In this corner of Ethiopia all the volcanic activity produces hot pots, boiling sulphur water and startlingly colorful pools. Not that a soak in a hot springs is on the agenda; unlike at home serious heat is the norm here and a cool pond would be more welcome. The Danakil is said to be the hottest place on Earth; temperatures regularly reach over 50c – that’s about 122f, if you don’t have Goggle open. November is the “cooler” month; there is a breeze to evaporate sweat, plenty of water to drink, and all in all it is not so uncomfortable for us tourists.
It is in this stifling heat that hominids evolved with a cooling system unique in the animal world and it started with rising up on two legs. Standing up gave us the advantage needed to become the most important mammal species on the planet. We don’t know the details – there’s that pesky 11 million years missing in the fossil record between an arboreal primate and an upright striding hominid – but we do know our cooling system works. Near Danakil in the hellishly hot Harar region Dr. Johanson discovered the famous Lucy fossil, she who stood on her two legs three million+ years ago. Her upright stance kept the sun’s radiation to a minimum and exposed more of her body to the cooling breeze offering her the opportunity to forage in the day’s heat while predators languished in the shade. Subsequent evolutionary adaptations gave us different hair – we have as many hairs as chimpanzee do, but ours are short and fine. They don’t inhibit sweat from reaching the surface where the breeze will cool us. Humans can survive in this cruel landscape but I wouldn’t want to do it naked like Lucy.
In the very early morning light we arrive at the Colorful Place, a fairly recently formed sulphur springs area. Quite small compared to the size of Yellowstone, these pools and yellow/green/orange colored rocks are far more accessible. Or maybe it is just that there is no authority in the area, you are allowed to tramp around and get close. Guards motion people away from known dangers but there are no signs, no barriers and no warnings. Like a lot of Africa, you are responsible for yourself. The morning light is picture perfect and more than one person said “I can’t stop taking photos!” – it is that spectacular. With no preamble the guides lead us to what appears to be another hot pot, bubbles popping up and spreading slowly about the 20ft square pool. But then the guides reach their hands into the pool – how crazy is that! The pool isn’t filled with water, it is full of oil. Magnesium in the rocks mixed with who knows what else has created a pool of warm light oil. It runs nearly clear off our hands; some people fill bottles with it and we rub it on our wind-dried legs. I want to jump in, it is so amazing. I hope we don’t come back here one day and find an expensive spa at this magical pool.
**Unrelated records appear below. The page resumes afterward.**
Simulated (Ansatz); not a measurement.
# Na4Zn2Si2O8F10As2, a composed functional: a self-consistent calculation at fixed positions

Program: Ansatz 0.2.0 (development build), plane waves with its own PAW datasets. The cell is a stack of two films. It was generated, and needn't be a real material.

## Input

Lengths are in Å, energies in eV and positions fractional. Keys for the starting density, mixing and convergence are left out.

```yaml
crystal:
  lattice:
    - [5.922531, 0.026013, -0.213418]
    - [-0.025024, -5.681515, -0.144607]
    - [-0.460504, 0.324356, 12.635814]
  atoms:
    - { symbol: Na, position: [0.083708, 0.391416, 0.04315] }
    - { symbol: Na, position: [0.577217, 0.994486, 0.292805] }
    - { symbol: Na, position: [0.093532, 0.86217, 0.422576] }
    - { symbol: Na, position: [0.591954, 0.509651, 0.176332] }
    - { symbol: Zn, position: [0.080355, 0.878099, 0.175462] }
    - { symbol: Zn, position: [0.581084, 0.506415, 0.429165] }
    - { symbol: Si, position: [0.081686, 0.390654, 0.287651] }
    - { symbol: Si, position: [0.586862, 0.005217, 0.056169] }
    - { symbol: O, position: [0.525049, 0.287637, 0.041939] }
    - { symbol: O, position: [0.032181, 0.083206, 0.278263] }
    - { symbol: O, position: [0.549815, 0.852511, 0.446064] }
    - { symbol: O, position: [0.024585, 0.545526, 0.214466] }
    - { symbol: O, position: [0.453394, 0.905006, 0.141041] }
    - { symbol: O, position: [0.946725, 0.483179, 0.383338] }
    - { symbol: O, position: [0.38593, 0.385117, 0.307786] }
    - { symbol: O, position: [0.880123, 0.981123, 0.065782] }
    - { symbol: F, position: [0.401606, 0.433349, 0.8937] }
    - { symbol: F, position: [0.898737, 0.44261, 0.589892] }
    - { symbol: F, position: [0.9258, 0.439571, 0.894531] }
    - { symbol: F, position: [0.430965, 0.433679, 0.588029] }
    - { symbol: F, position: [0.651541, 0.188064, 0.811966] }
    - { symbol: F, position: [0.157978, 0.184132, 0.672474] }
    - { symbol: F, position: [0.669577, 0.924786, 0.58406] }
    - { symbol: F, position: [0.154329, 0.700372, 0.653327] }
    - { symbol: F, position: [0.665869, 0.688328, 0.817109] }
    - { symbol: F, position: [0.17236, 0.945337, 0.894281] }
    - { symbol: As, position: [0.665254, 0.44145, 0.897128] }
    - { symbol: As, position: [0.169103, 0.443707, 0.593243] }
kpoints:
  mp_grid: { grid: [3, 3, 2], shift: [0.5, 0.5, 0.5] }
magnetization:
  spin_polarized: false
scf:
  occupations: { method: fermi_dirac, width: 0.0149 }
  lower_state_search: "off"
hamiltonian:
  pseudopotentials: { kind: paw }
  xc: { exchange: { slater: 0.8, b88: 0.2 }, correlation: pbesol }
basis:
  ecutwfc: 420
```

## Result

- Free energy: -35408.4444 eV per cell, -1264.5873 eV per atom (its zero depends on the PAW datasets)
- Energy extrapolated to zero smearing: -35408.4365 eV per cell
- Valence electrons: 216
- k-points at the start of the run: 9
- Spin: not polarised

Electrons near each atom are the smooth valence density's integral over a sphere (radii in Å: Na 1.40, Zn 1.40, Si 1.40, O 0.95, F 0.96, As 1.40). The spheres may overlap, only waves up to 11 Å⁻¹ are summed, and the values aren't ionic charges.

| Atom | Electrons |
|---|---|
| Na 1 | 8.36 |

Salt used in laser technologies is mined here using archaic but common techniques. Long camel caravans travel days across the desert carrying blocks of salt carved right from the ground, then they return for more. Salt is mined in likely the most arduous and lowest paying work in the country. Men chop a sizable section from the salt pan using axes then they pry it up using a long beveled pole polished smooth with use. A special tool is used to break up the big section into the correct size block (about five kilograms); blocks are stacked up to be loaded on the camels and on it goes. The men are whippet-thin, wearing sunglasses and colorful socks to protect from the constant exposure to the element. As we are leaving the breeze became a wind and sand begins to fill the air. The relatively comfortable conditions decline rapidly. We were fortunate to have seen this place so easily but the salt miners will stay through any circumstance and as our guide Haile said, they never complain. The camels do, they bawl and honk and spit, but as a beast of burden in this unforgiving place they are unsurpassed.